StefanKarpinski · on March 8, 2019

> but the reality most of us don't store integers in a vector or tree, we store bigger things.

I work in numerical computing where storing 64/32-bit floats is by far the most common use case. In this world, storing a lot of small, immutable values is the norm and using pointer-heavy data structures would be a disaster.

That's a good trick that I'll have to think about good ways to expose safely in a higher level language.

ecshafer · on March 7, 2019

Do all programmers program on 64 bit x86 machines? I am not an embedded or systems programmer so I don't have the answer to this question. But does your statement hold true for all of the other chips that uses in the embedded space? If not, then teaching those pointer heavy structures is useful for programmers that go on to use arm or other non x86 chips.

BubRoss · on March 7, 2019

I'm not sure why he made a big deal about pointer size. That is not the problem as far as I have seen. Memory latency (in combination with TLB lookups, which can end up also hitting memory latency) is the problem.

Everything else he says I completely agree with, but I think pointer sizes muddies the water.

StefanKarpinski · on March 8, 2019

Doubling of pointer size doubles the memory overhead (where overhead is defined as memory used that isn't your data). Sure, it's not the worst part of pointer-heavy data structures, but if the overhead is doubled, that's potentially twice as many unnecessary cache misses.

kazinator · on March 7, 2019

Lol, I made a C library on this very topic years twenty years ago.

http://www.kylheku.com/~kaz/austin.html

"Austin" provides several container data structures in a single instance. With a function call it can be instructed to change the representation from any one of them to any other. E.g. a red-black tree can be told to become an AVL tree or sorted list and so on.

When I wrote this and announced it, a gentleman from Austria named Carl Van Tast contributed the AVL. I've not encountered him since; I remember telling him it was Van-Tast-ic. That could why I haven't encountered him since.

The API is in "udict.h" (universal dictionary). The algorithms are enumerated thus:

  #define UDICT_LIST      0
  #define UDICT_BST       1
  #define UDICT_REDBLACK  2
  #define UDICT_SPLAY     3
  #define UDICT_AVL       4

cousin_it · on March 7, 2019

I think there's a simpler solution, with one loop and no recursion, in O(n) time and O(1) space.

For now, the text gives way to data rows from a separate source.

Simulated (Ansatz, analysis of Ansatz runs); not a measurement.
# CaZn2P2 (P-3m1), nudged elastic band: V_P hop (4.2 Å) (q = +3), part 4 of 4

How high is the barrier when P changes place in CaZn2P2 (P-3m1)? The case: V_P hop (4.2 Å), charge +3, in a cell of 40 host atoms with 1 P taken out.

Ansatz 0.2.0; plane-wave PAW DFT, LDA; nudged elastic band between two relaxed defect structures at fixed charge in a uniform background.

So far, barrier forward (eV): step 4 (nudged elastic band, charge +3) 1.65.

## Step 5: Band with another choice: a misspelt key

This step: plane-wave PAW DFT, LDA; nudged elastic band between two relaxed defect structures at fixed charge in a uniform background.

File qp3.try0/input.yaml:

     static Node treeToCycle(Node root) {
      Node pseudoRoot = new Node();
      pseudoRoot.left = null;
      pseudoRoot.right = root;
      Node tail = pseudoRoot;
      Node rest = root;
      while (rest != null) {
        if (rest.left == null) {
          rest.left = tail;
          tail = rest;
          rest = rest.right;
        } else {
          Node temp = rest.left;
          rest.left = temp.right;
          temp.right = rest;
          rest = temp;
          tail.right = temp;
        }
      }
      Node head = pseudoRoot.right;
      head.left = tail;
      tail.right = head;
      return head;
    }

DerekL · on March 9, 2019

Let me explain to everyone else how your function works. It's turning a tree into a list. The tree is rooted at “rest”, and the list starts at “pseudoRoot” and ends at “tail”.

If the root of the tree has no child on the left, it pops that node and adds it to the end of the list. If it does have a left child, then it does a right rotation on the tree, which makes the left side smaller. (See https://en.wikipedia.org/wiki/Tree_rotation .)

I was wondering if this really runs in linear time. Call a node in the tree good if it lies on the right-most part of the tree. In other words, a node is good if the path from the root to that node only goes right at each step. The root is always good. A node is bad if it is not good. Each right rotation turns a bad node into a good one, and the pruning removes one good node. So it is really O(n) time.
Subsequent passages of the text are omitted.